Liberal Democrat leadership performance. Our regular comparative table updated to include Jo Swinson’s short period of leadership. Data includes the leader’s personal ratings (highest and lowest), the party’s ratings (highest and lowest), best and worst election outcomes, and numbers of MPs, MEPs, councillors and party members at the beginning and the end of their term of office. Jo may not have held the post for long, but she did succeed in boosting the party’s membership to record levels.
The ‘Mangold’s Champion’. Stephen Ridgwell tells the story of Lloyd George, the Game Laws and the campaign for rural land reform in Edwardian England – a crucial part of building the Liberal appeal for the election scheduled to take place in 1915. The article opens with a speech at the Oxford Union in November 1913: ‘upon arrival at the union building, the car in which Lloyd George was travelling was pelted with mangold wurzels and a dead pheasant was thrown at his head’. This unconventional welcome was followed by the inclusion of Welsh Rarebit and Pheasants à la Mangel Wurzel on the pre-debate dinner menu.
Birmingham, the ‘Caucus’ and the 1868 general election. Ian Cawood examines one of the consequences of the Second Reform Act, the decision to limit voters in cities to fewer votes than the number of MPs elected across the city. For the 1868 election Birmingham (and several other cities) was allocated three MPs, to be elected in a single multi-member constituency. Voters were limited to two votes each in an effort to prevent the largest party in the city winning all three seats – but it occurred to Joseph Chamberlain and the Birmingham Liberals that if they distributed Liberal voters efficiently between their three candidates they could win all of them. Thus was formed the Liberal ‘caucus’ – which not only succeeded in winning all three seats but had a major impact on the development of party organisation in the nineteenth century.
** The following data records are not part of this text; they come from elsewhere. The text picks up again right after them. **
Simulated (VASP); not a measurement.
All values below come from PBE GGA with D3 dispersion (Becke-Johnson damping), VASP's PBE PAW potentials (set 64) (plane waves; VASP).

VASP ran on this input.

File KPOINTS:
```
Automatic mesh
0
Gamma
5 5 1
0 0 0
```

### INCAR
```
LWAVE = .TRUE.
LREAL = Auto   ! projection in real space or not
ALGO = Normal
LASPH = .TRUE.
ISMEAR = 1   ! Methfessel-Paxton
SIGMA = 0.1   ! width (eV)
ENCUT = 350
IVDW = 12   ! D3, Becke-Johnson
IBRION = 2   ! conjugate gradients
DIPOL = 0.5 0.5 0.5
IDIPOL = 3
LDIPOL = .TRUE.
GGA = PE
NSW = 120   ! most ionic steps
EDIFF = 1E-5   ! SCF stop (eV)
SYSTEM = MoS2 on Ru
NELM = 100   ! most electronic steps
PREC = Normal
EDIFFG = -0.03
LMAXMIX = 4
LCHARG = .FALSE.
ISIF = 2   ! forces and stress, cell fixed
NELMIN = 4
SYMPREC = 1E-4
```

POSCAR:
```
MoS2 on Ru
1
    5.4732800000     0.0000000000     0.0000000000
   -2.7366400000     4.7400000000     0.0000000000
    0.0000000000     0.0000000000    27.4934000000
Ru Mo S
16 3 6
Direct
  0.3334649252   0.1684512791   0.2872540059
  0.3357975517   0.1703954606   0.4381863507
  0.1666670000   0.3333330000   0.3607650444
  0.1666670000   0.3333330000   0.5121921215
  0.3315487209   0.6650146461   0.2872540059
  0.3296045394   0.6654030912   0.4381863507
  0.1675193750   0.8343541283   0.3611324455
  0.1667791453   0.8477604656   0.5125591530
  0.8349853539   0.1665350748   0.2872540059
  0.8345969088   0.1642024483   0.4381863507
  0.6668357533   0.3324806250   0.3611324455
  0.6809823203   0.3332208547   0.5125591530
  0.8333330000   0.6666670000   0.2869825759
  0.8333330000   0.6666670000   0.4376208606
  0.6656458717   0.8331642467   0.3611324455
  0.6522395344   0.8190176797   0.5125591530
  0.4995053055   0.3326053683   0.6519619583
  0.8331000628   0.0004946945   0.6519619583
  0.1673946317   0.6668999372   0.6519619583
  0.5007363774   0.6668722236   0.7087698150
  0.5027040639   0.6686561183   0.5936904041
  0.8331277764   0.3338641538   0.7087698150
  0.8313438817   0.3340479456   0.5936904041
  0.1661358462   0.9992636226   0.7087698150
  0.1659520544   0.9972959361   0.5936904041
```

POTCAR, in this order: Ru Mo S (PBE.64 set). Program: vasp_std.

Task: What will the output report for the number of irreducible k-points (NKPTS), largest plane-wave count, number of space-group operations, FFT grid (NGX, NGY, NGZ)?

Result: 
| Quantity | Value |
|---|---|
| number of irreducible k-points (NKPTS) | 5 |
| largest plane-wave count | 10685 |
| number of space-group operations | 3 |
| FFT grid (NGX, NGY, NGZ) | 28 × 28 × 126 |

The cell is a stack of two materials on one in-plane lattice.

The Journal also includes a report of our fringe meeting at the autumn conference, on the Liberal Party, health policy and the origins of the NHS, and several book reviews and other items. Subscribers should have already received their copy (or it’ll be arriving soon); anyone else can purchase it via our website (www.liberalhistory.org.uk). And if you take out an annual subscription, either online or in person (£25, or £15 unwaged), you’ll get this issue and three further issues.
Finally, we’re also advertising our next speaker meeting, on the 1979 General Election. Lord David Steel, Baroness Shirley Williams and Professor Sir John Curtice will discuss the 1979 general election and its significance for British politics in general and the Liberal Party in particular. All are welcome, whether or not you subscribe to the Journal of Liberal History. It’s taking place at 7.00pm on Monday 3 February in National Liberal Club in London, following the Liberal Democrat History Group’s AGM at 6.30pm. See here for more details.
* Duncan Brack is a member of the Federal Policy Committee and chaired the FPC’s working group that wrote Rebuilding Trade and Cooperation with Europe.
7 Comments
The LIberal History Group is something of a hidden gem within the Lib Dem
Disagree profoundly with the assertion that revoke 50 only cost us a few votes. First of all our poll ratings went south after this policy was announced. Secondly it had a huge opportunity cost alienating all leave voters. Thirdly it became a huge distraction. Although I admire Curtis I would remind readers that his exact predictions of the Scottish result was way wrong, because his ample size was too small and their are say 10 seats that are outliers due to local factors and massive tactical voting.
Worth pointing out surely that pro-Brexit parties gained 48% of votes cast, so there is no mandate for Brexit, just as the 17m that votes to leave represented about 1/3 of eligible adults. To build on this, the remain/PV parties didn’t work together, as Farage and the Tories clearly did, and remain completely lost the narrative wars – poor Boris couldn’t get the ‘peoples’ Brexit through parliament’ – he did! The Beeb and the RW toadies finding endless interview fodder with northern folk voting Tory for the first time, remainers who now felt honour bound to get the referendum result done – there was actually no remain response to thos twaddle, and no media space for the truth anyway.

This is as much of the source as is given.